This concerns whether p-values from lmer can be trusted. From

simulations, it seems that lmer can produce very small, and probably

spurious, p-values. I realize that lmer is not yet a finished product.

Is it likely that the problem will be fixed in a future release of the

lme4 package?

Using simulated data for a quite standard mixed-model anova (a balanced

two-way design; see code for the function SimMixed pasted below), I

compared the output of lmer, for three slightly different models, with

the output of aov. For an example where there is no fixed treatment

effect (null hypothesis is true), with 4 blocks, 2 treatments, and 40

observations per treatment-block combination, I find that lmer gives

more statistical significances than it should, whereas aov does not have

this problem. An example of output I generated by calling

> SimMixed(1000)

is the following:

Proportion significances at the 0.05 level

aov: 0.05

lmer.1: 0.148

lmer.2: 0.148

lmer.3: 0.151

Proportion significances at the 0.01 level

aov: 0.006

lmer.1: 0.076

lmer.2: 0.076

lmer.3: 0.077

Proportion significances at the 0.001 level

aov: 0.001

lmer.1: 0.047

lmer.2: 0.047

lmer.3: 0.047

which is based on 1000 simulations (and takes about 5 min on my PowerMac

G5). The different models fitted are:

fm.aov <- aov(y ~ Treat + Error(Block/Treat), data = dat)

fm.lmer.1 <- lmer(y ~ Treat + (Treat|Block), data = dat)

fm.lmer.2 <- lmer(y ~ Treat + (Treat-1|Block), data = dat)

fm.lmer.3 <- lmer(y ~ Treat + (1|Block) + (Treat-1|Block), data = dat)

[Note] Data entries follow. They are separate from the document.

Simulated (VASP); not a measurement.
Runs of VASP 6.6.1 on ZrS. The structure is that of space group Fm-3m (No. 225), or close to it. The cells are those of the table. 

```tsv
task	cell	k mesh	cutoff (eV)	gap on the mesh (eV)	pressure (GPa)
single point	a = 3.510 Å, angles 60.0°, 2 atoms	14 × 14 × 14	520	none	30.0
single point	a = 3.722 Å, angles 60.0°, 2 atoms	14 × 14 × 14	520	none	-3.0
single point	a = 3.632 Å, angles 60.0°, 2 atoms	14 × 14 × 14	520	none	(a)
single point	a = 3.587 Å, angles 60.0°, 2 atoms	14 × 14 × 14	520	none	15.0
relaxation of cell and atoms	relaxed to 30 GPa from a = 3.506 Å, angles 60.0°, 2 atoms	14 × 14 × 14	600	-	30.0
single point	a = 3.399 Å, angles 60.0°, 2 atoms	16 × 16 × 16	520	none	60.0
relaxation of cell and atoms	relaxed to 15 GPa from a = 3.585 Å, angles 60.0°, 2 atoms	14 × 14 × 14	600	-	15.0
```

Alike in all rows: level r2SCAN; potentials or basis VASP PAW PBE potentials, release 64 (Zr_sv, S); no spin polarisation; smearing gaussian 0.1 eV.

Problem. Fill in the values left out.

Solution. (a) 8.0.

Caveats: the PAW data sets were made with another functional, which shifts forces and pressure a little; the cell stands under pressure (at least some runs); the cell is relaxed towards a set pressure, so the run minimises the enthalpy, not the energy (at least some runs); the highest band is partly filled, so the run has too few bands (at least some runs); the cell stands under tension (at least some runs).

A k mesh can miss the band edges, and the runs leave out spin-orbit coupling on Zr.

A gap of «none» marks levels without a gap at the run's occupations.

It seems that, depending on the level of the test, lmer gives between a

factor of 3 to a factor of around 50 times too many significances. The

first two lmer models seem to give identical results, whereas the third

(which I think perhaps is the one that best represents the data

generated by the simulation) differs slightly. In running the

simulations, warnings like this are occasionally generated:

Warning message:

optim or nlminb returned message false convergence (8)

in: "LMEoptimize<-"(`*tmp*`, value = list(maxIter = 200, tolerance =

1.49011611938477e-08,

They seem to derive from the third of the lmer models. Perhaps there is

some numerical issue in the lmer function? From running SimMixed()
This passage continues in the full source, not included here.